It’s no secret that motorcyclists face unique risks on the road, compared to typical passenger vehicles. The open and exposed feeling of a motorcycle is what draws more than 8.5 million motorcyclists to it in the first place, but it can also be the reason for serious injuries or even death.
Nearly 5,000 motorcyclists were killed in accidents in 2012, up 7.1 percent from the year before, according to data from the National Highway Traffic Safety Administration. Another 93,000 motorcyclists were injured in 2012, up approximately 12,000 from 2011. Motorcyclists are five times more likely to be injured in a car accident than the occupants of a passenger car, and they are 26 times more likely to be fatally injured.
Motorcyclists share a unique set of hazards on the road. Common causes of motorcycle accidents include:
- Failure to detect: Motorcycles are smaller targets than passenger cars, making it easy for them to be obscured by other vehicles, signs, or adverse weather. This problem is especially difficult at intersections, where nearly 70 percent of motorcycle crashes occur.
- Failure to yield: Failure to the yield right of way to a motorcyclist is a contributing factor in 35 percent of motorcycle accidents, according to a study by the U.S. Department of Transportation. This goes hand in hand with failure to detect, as many motorists claim not to have seen the motorcycle when changing lanes, turning left at a stoplight, merging onto the highway, or making another maneuver.
- Failure to stay in one’s lane: Drifting into another lane, changing lanes without a turn signal, or changing lanes without looking contributed to nearly 10 percent of all motorcycle crashes. When a passenger car drifts in and out of a motorcyclist’s lane, it can cause the biker to swerve or change lanes to avoid a collision, which can be extremely dangerous with other vehicles on the road.
- Speed “wobble” accidents: At high speeds, the front of the motorcycle may begin to “wobble” or shake. Often, this is a sign of misalignment between the front and rear tires of the bike. As such, the manufacturer of the motorcycle might be on the hook if you are involved in an accident due to a high-speed wobble under the theory of product liability.
- Road hazards: A motorcycle driver must pay special attention to road hazards because certain road hazards, such as potholes, can be extremely dangerous for motorcyclists but only a minor nuisance to other drivers. This may include oil slicks, debris, loose gravel, ruts, uneven pavement, railroad tracks, puddles, or other objects in the roadway. WIth only two wheels on the ground, motorcycles have less stability and are less able to recover from rough spots in the road.

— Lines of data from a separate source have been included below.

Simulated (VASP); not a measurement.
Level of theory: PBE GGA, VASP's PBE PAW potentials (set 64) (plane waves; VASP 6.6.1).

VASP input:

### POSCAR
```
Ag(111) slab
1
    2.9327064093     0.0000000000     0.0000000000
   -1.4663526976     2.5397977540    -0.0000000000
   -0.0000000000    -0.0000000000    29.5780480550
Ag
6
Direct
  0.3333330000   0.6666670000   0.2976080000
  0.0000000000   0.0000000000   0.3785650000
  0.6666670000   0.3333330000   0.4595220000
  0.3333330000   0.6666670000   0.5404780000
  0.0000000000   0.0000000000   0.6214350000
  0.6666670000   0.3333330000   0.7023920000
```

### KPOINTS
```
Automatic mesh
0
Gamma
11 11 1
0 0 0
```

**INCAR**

- Lane splitting: While lane splitting is not legal in New Jersey, it is still a common occurrence that can be hazardous for motorcyclists. “Lane splitting” means to drive in between two lanes of stopped or slowly moving cars, typically during a traffic jam. Lane splitting contributes to a large share of motorcycle accidents because the other vehicles are in very close proximity to the motorcycle; the rider has less space than usual to maneuver; and other vehicles are not expecting another vehicle or motorcycle to pass them in heavy traffic.